Buffett's Parting Portfolio Moves: $4.5bn in AI Exits and a New Bet on Tradition
Warren Buffett, the billionaire investor and long-serving chief executive of Berkshire Hathaway, made a series of notable portfolio adjustments in the period before his retirement, offloading approximately $4.5 billion worth of shares in two artificial intelligence-linked companies while simultaneously opening a new position in a business that has been operating for 174 years.
The disposals, reported by The Motley Fool and carried by Yahoo Finance, represent some of the most consequential late-career trades by one of the most closely watched investors in financial history. Buffett has long maintained scepticism toward technology valuations untethered from traditional earnings metrics, and the decision to trim two AI-exposed positions fits a pattern of caution he has expressed in recent years toward the sector.
The identity of the two AI stocks sold and the 174-year-old company in which Berkshire initiated a new stake were not detailed in the initial reports. However, the scale of the disposals, at $4.5 billion across just two positions, signals a meaningful reallocation of capital rather than routine portfolio housekeeping.
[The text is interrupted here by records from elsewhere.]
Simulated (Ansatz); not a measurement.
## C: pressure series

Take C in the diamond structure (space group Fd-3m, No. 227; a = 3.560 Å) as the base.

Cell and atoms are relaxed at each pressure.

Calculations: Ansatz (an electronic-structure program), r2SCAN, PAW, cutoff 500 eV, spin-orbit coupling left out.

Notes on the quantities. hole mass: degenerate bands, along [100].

The new position in the long-established company is consistent with Buffett's stated investment philosophy, which has always centred on businesses with proven histories, predictable cash flows, and durable competitive moats. A company operating for nearly two centuries would, in principle, fit that framework closely.
The trades are among the final strategic decisions attributed to Buffett before he transitions away from active management, marking the end of an era that has defined value investing for generations of market participants.